These aren't secrets, but I haven't told anyone either.
I may sound bipolar but I mostly just write about really great things or really bad things. Extremes, right?
I promise my feelings are continuous over the real emotions.

Tuesday, November 17, 2015

I did math again

I did math again for the first time in what feels like years.

I found a job at MIT Media Lab that looks so awesome. I'm almost qualified for it. I just need figure out if the engineering is really for me. The perfect interdisciplinary life is waiting for me, somewhere.

It was the last day of my Confucius Institute Chinese Class. I left work ten minutes early, and the sunset came at me in between tunnels on muni as chocolate covered espresso beans took over my feelings.

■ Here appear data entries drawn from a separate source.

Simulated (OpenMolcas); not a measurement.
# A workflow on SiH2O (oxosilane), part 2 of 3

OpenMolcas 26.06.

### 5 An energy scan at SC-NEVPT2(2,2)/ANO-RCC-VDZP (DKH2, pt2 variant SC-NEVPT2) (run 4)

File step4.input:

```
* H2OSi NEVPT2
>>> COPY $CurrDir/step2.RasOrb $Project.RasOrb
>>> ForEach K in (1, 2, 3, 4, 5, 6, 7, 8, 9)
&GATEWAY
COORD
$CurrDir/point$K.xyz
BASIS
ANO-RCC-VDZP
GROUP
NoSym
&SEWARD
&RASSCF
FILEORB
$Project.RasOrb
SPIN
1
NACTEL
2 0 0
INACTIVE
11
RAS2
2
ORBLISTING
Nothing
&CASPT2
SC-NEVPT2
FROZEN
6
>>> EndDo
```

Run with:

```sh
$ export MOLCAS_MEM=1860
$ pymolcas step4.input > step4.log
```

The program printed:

Chinese was weird, but I really appreciate the friends I made in that class. We saw the propaganda arm come out a little bit, which was funny.

In the dungeons of the Civic Center Bart station a girl sat next to me factoring polynomials and I thought... that could be me.

I'm 870 pages into 1Q84. A main character is a math prodigy and math teacher, and I'm a little jealous of him.

And then I finally cracked open Boas when I got home, and I took half a page of notes and did two quick arithmetic problems before I started to tear up. Not from a panic attack or anything, but just from seeing an old friend who I had a falling out with and I might be ready to forgive.

It's not fun yet, but it doesn't hurt as bad. I'm going to take it very slow, and forgive myself as well.